I have always wondered if the moon followed everyone home the way it does me.
Its light brightly shining in the night sky as it guides me.
Its beauty has a way of making me feel calm, and at peace. Giving me hope that there will not always be such great negativity.
Will there be a time in all the changing stations, where there is reprieve?
My son often says when it gets dark, “mom, the moon has turned on its light to brighten the sky!” At the tender age of three, it often baffles me as to how it is even possible for him to be as advanced as he is. He thinks so simply yet so deeply of all around him. He queries greatly what he knows not and seeks understanding for the confusing. He connotes the moon’s light with that of a night light, illuminating and brightening the sky for all to see. He is one of my greatest achievements, he is my blessing. He is my moonlight.
Last night, as I travelled home with my pair of thirties I was enamoured by its fullness, its glowing beauty and my son’s ability to also be intrigued by it.
In this life, there can be so much negativity that it is easy to get swallowed by the darkness. As a single-parent I have been faced with many a dark night. At times I wonder, is there anyone else going through these severely hard times Lord? Or do you see me as some sacrificial lamb set up for the slaughter? As I write this I am completely engulfed in negativity. I can only hope that after the night I have been enduring the moon’s light would render me some amount of peace. For the past few minutes he has been banging on the gate, yelling for my son who was peacefully asleep. Not sure if the disturbance was in attempts to wake him from his slumber or just to be a nuisance. Either way it felt as though the four walls of the room I was in came closer and closer to crumbling. A familiar sense of discontentment has been swirling. An incredibly deep pit has been dug in my gut.

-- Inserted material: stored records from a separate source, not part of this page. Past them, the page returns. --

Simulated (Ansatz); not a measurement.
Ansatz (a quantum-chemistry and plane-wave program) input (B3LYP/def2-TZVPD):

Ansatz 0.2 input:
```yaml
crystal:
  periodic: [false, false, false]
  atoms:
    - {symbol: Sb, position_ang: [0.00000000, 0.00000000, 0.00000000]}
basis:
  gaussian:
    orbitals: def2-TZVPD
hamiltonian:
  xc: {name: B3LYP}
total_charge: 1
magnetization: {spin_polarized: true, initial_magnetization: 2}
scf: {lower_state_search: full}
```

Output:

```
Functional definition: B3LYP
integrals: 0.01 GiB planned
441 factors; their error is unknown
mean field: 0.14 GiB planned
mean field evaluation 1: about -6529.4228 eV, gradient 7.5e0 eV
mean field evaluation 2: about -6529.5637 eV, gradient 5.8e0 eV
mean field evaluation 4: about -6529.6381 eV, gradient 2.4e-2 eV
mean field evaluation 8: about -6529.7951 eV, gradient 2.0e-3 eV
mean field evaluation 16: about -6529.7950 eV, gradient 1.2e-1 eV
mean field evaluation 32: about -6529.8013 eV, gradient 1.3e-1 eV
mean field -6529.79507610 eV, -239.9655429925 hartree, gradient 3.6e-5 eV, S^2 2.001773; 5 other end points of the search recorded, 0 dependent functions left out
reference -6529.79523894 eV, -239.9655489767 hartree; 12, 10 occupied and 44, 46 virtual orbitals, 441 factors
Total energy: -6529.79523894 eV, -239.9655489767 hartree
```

#1 flesh and blood he says, it’s laughable really because you don’t have a clue as to how he eats, sleeps, or breaths. But because we live in a world that is deeming itself to be so politically correct he is just deemed as a terrible ‘father’ (that’s according to one counselor). It’s often tough when you must share your child, and it’s even more difficult when the person you are forced to share with is absolutely impossible.
Court scenarios are so uncertain. They make you question your moral compass. They make you question all that you know to be true and just. They make you question whether or not you have some level of sanity. They make you question when you will come back to some semblance of peace.
Prayer has been helping me. Though the moon shifts its stance, it is still there. Though it may not always remain full it is there. Though I am feeling less that whole it still guides me. My being feels a little out of whack but there will be goodness and greatness to follow soon.
Though the battle has not yet commenced there will be some reprieve even if it doesn’t come in the exact form I want it to be.